The Yankees favor the current preference for tight pitch counts for starters followed by a March of Relievers, one broad-shouldered 98 m.p.h throwing dude after another. The Yankees feature two of the best in their pen: Zack Britton, the setup man, and Aroldis Chapman, the 103 m.p.h closer executioner.
The Astros offer a trio of Cy Young Award-winning aces: Cole, Justin Verlander and Zack Greinke, all of whom threw more than 200 innings and won between 18 and 21 games. Just two Yankee starters exceeded 160 inning this season.
The Astros will go as far as that absurd abundance takes them. Which is why the Yankees failure to capitalize on Cole’s first inning struggles loomed as important. As is true of most aces, he is at his worst in the first inning, with a 3.55 E.R.A. this season.
If Cole, however, survives into late innings, the end is nigh.
“That’s old school, right?” said Astros manager A.J. Hinch. “We like when the starter gets to pitch a little bit.”
This playoff struggle for the American League pennant was in some ways a typical Yankee affair, which is to say that the crowd was loud and fired up, even as thousands of fans remained stuck outside on interminable security lines, leaving many seats empty for the first pitch. (Credit is due the Yankee bleacher bums, however. At game time the fancy seats were half-empty but the bleachers were overflowing).

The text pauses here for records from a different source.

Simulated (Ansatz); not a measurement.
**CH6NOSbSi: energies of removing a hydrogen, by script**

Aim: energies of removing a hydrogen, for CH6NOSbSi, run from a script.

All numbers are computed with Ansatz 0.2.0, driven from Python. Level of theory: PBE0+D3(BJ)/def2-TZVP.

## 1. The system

This being New York, rumors of celebrity sightings snaked through the crowd. Would Trump consigliere Rudy Giuliani take his usual seat behind the plate? Or would the prospect of overeager congressional subpoena process servers prompt Hizzoner to take refuge in the fastness of his condo?
The Yankee starter, Luis Severino, 25, is splendidly talented but he looked like a starter on a hot tin roof through the first innings. On his third pitch, Severino had the misfortune to throw to 5 foot 6 Jose Altuve.